Here’s a little cross referencing fun I don’t include in my review: On pages 267-272, the chapter called “Band Attack,” she reports on an incident at the happening LA folk rock club The Trip in which loose cannon Dick St. John explodes at the hipster back up band just before going on stage with them, for not appearing to treat him with proper respect. The performance is awful – Dick and Dee Dee are singing off key and Dee Dee sees the guitarists snickering out of the corner of her eye. She realizes the group has probably retaliated by tuning up a half step, while Dick, after the set, blames it all on her.

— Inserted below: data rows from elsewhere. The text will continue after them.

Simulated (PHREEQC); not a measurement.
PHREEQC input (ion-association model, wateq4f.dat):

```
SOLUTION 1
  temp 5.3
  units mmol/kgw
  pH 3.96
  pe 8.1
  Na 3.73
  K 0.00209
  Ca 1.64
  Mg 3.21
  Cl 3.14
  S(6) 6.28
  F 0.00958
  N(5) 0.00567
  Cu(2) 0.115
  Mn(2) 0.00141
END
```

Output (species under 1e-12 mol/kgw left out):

Jump over to Love drummer Michael Stuart-Ware’s 2003 memoir Behind the Scenes on the Pegasus Carousel, on pages 24-25. He’s talking about a gig at the Cinnamon Cinder, where he’d been playing regularly with the Sons of Adam (featuring guitarist Randy Holden). Dick and Dee Dee arrive just before the gig, tension’s in the air, and all throughout the disastrous set, Dick says things to the audience like “Jeez, this band is crappy, isn’t it?” and how big stars like him sometimes have to put up with crap like that.

The back story to this gig, according to Stuart-Ware, was that Dick had previously attempted to groom the Sons of Adam in his image, recording some demos and adding his own unique voice into the mix. He was furious when they finally begged off, so when Dick and the band were unexpectedly reunited by a promoter, Dick got his revenge, Stuart-Ware implies, by berating the band on stage and trying to make them look like inexperienced schlubs. Dee Dee mentions in her book that Dick (strictly a business partner) was always up to music biz stuff she didn’t know about, so maybe this was yet another example of that. Was it the same gig? Although each of their anecdotes take place at different venues, my hunch still leans towards yes.

[Update: Thanks to Dee Dee for setting my idle speculation to rest (see comments) – sounds like these were different gigs altogether – and for giving us a heads up on Dick Peterson’s Kingsmen memoir, Louie Louie, which has another account of St. John’s adventures.]

One Response to “Pop Matters review of Vinyl Highway

  1. Kim Says:

    All comments for this post were regrettably lost in the disaster of 12/08, including Dee Dee Phelps’s own wonderful response. Sigh.